Two former Alaska state representatives who were convicted on corruption charges in the probe that ended the political career of Sen. Ted Stevens should be released from prison because the Justice Department has found information that should have been disclosed to the defense prior to trial, government lawyers announced this afternoon.
Justice lawyers filed a 4-page motion today (.pdf) urging the U.S. Court of Appeals for the 9th Circuit to remand the cases of former Alaska state representatives Victor Kohring and Peter Kott to the U.S. District Court for the District of Alaska to allow further proceedings there, according to a Justice Department statement. Prosecutors did not drop the charges.
In addition, Attorney General Eric Holder Jr. is instructing the Criminal Division to review the entire investigation of public corruption in Alaska to determine whether all discovery obligations have been fulfilled. The acknowledgement that prosecutors were negligent in the Kott and Kohring cases is a further embarrassment for the Justice Department, which is already reeling from the collapse of the Stevens prosecution.
In April, Judge Emmet Sullivan of U.S. District Court for the District of Columbia dismissed all charges against Stevens at the request of the Justice Department. In the Stevens case, a team of veteran Justice lawyers who were conducting post-trial litigation about prosecution misconduct uncovered documents that the trial lawyers improperly failed to give to Stevens’ defense attorneys at Williams & Connolly.

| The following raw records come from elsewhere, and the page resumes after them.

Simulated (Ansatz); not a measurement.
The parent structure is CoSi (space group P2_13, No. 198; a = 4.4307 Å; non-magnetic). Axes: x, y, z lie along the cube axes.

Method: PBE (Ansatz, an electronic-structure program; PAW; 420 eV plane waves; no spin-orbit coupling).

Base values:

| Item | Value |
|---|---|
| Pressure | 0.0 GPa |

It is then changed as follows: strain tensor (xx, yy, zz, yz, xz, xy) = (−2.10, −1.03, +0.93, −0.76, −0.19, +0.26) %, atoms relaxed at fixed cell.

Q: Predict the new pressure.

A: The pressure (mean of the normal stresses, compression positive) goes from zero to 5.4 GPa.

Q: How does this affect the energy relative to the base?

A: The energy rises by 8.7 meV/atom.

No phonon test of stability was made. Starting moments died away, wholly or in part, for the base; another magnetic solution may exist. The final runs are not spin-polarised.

After Sullivan vacated the jury’s verdict against Stevens, the judge ordered a criminal contempt investigation against the team of Justice lawyers who put together the Stevens case: William Welch II, chief of the Public Integrity Section; his deputy chief, Brenda Morris; trial attorneys Nicholas Marsh and Edward Sullivan; and assistant U.S. attorneys Joseph Bottini and James Goeke.
Court records show Goeke, Bottini, Marsh and Sullivan were the prosecutors in the government’s cases against Kohring and Kott. Holder, in a statement, did not name the lawyers involved in the cases and did not identify the nature of the records that the government failed to turn over to defense lawyers.
“Department of Justice prosecutors work hard every day and perform a great service for the American people,” Holder said in the statement. “But the Department’s mission is to do justice, not just win cases, and when we make mistakes, it is our duty to admit and correct those mistakes.”
Lanny Breuer, assistant attorney general of the Criminal Division, said in a statement that the Justice Department will continue regular discovery training for prosecutors “to make certain that they perform their duties in adherence to the highest ethical standards.” The supplemental training was launched following the dismissal of charges against Stevens, who was accused of filing false Senate financial disclosure forms.
Kohring, 50, convicted in November 2007 on charges that included bribery, was sentenced last year to 42 months in prison and two years of supervised release. Kohring is imprisoned at Taft Correctional Institution in Southern California.
His lawyer, John Henry Browne, a solo practitioner in Seattle, said he took a call today from Justice lawyer Kevin Gingras of the Criminal Division’s appellate section. Gingras said there was material that Browne should have had at trial. Browne said Gingras did not describe the evidence that was withheld.
The review of discovery disclosures in the Kohring and Kott cases is not complete, Gingras said in a filing today in the 9th Circuit urging the court to remand the case to the trial court. “The government files this motion, however, because the process has uncovered material that, at this stage, appears to be information that should have been, but was not, disclosed to appellant before his trial,” Gingras said.
Browne was elated at the news. “Thank God we've got judges like Judge Sullivan, thank God we've got lawyers like Brendan Sullivan, thank God we've got attorneys general like Eric Holder, otherwise this would have never come to light," Browne said. "I'm just riding on their coattails."
The other defendant, Kott, who is 59, was sentenced to 72 months in prison after a jury convicted him in September 2007 on similar charges. Kott is incarcerated at the medium-security federal prison in Sheridan, Oregon. Kott’s lawyer, James Wendt of Anchorage, was not immediately reached for comment today.